Yesterday, AT&T accidentally started streaming the premiere episode of Game of Thrones Season 8 yesterday four hours early. As fans awaited the first episode scheduled for 9:00 pm ET / 6:00 pm PT, Twitter lit-up with some DirecTV Now customers posting images of the show to prove it. This started at around 5 pm ET, four hours before the official premiere time.
Subscribers were even invited to view the premiere. DIRECTV Now sent out an auto email telling customers it was time to watch the premiere episode. AT&T said in a quickly-released statement “Apparently our system was as excited as we were for ‘Game of Thrones’ last night and gave a few DIRECTV Now customers early access to the episode by mistake.”
One might immediately think this was a slip-up on time zones, and if it were a 3-hour difference (Eastern vs. Pacific time) that might have been the case. But a full four hours seems like an odd mistake.
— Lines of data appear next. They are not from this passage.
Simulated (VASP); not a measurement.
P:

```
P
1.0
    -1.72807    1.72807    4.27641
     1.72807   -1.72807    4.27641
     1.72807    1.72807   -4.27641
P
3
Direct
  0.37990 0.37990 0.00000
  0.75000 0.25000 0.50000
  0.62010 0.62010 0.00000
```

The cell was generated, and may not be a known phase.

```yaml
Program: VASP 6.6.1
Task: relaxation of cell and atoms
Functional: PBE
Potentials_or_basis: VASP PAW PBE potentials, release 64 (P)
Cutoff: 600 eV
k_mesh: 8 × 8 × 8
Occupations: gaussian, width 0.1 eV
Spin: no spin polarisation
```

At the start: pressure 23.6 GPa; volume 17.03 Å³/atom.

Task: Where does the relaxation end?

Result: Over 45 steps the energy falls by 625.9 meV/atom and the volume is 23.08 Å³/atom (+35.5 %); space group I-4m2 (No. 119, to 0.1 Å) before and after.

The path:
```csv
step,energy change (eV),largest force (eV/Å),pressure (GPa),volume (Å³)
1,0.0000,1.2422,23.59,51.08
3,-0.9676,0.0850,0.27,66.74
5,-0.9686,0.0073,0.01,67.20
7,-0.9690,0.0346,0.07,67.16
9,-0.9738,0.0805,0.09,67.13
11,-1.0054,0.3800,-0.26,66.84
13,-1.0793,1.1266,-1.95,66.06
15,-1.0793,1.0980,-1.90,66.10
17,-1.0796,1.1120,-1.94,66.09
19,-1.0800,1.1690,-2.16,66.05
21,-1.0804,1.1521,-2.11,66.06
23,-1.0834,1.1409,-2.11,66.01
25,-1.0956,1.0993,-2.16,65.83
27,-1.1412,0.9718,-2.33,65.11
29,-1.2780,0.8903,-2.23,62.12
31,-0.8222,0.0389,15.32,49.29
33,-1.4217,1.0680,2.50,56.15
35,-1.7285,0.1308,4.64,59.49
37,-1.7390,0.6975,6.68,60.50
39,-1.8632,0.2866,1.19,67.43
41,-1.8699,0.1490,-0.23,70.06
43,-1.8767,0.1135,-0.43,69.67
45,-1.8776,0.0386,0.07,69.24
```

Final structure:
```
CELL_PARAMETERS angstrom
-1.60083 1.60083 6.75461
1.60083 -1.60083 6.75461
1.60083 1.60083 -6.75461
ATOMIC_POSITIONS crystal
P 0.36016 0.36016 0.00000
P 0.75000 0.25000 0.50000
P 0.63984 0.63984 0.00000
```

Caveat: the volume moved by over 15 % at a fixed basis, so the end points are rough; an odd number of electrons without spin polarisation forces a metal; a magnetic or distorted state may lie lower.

Is AT&T in trouble for the goof up? If GOT was from a different network, maybe. But since HBO is owned by AT&T there probably won’t be any repercussions — unless evidence points to a single employee who goofed.
We just hope that person doesn’t get into too much trouble because in the end, does it really matter? Fans on Pacific Time can already watch premieres earlier than those who live in Eastern Time zones. So what’s another hour?
What HBO really needs to look out for are leaks of any future episodes of GOT to torrent websites prior to airing. Those kinds of leaks hurt AT&T in the long run in terms of subscribers and home media sales, and on a larger scale the entertainment industry.
Many episodes and scripts of Game of Thrones have been leaked in the past, like when the first 4 episodes of Season 5 were uploaded to pirate sites. In 2017, a hack of HBO’s servers included outlines of several episodes of Season 7.